Eagle eyed readers will spot that the appellant in this judgement was in fact assisted by ourselves in challenging the UKBA, both at the First Tier Tribunal and subsequently the Upper Tribunal.
The Upper Tribunal's decision, after a hearing before the President of the Upper Tribunal (Immigration and Asylum Chamber) Mr Justice Blake and Senior Immigration Judge MacLeman, is fairly far reaching.
Currently UKBA, for the majority of postal applications under the various provisions of the Immigration rules, will simply return an application as invalid if there are any issues with the fee payable. The difficulty is that the regulations that govern immigration application fees would only render an application invalid if the applicant fails to provide all necessary information to take the fee (in the case of debit/ credit card payments). UKBA's current processing approach appears to admit of no possibility that an applicant would give all necessary authority to debit their card but that the fee would be unable to be taken for a reason outside the applicant's control. Reasons why this could happen would sensibly include error on their side, or perhaps with the 3rd party contractor (ATOS) who administrates their systems.
None of this would be a problem, or indeed of much note, except for the UKBA's frequent action of returning an application after the applicants current leave has expired. The first application made is considered not valid and therefore any future application would be doomed to fall 'out of time'. As anyone with even a cursory understanding of UK immigration law knows, it is imperative that any application to extend permission to remain in the UK is made before the expiry of the persons current leave. To have leave when you apply is not only a requirement of most of the immigration rules, but also generally a prerequisite for an appeal against any decision not to extend leave.

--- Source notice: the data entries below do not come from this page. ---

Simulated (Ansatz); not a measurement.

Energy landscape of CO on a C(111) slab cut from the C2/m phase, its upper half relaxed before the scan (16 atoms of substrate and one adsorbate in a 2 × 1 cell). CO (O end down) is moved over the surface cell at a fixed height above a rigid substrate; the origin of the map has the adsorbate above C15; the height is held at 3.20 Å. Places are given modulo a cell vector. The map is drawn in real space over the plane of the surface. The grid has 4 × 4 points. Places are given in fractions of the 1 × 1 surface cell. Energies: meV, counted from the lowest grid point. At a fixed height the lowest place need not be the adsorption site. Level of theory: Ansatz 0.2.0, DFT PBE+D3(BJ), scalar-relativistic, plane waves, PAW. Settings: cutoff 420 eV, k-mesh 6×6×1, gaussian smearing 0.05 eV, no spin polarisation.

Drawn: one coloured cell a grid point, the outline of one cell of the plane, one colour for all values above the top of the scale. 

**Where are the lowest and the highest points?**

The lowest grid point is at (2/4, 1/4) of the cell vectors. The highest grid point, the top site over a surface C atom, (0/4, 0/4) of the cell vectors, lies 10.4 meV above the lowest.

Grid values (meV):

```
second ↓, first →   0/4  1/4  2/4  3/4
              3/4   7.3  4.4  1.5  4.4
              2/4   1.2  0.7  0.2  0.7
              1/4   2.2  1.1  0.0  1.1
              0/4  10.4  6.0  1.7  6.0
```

Ultimately therefore UKBA's choice to return applications in this way can have fairly devastating effects for applicants. The system seems unfair. Certainly it would be perverse if an applicant were to lose the right to reside in the UK because of a processing error at UKBA.
The Upper Tribunal agreed and has made several recommendations that may affect how UKBA will process payments in future. In addition the Upper Tribunal has placed the onus of proof in respect of payment issues on UKBA. This means that when UKBA simply assert that there was a problem and an applicant disputes the fault lay with them, UKBA will have the duty to prove this.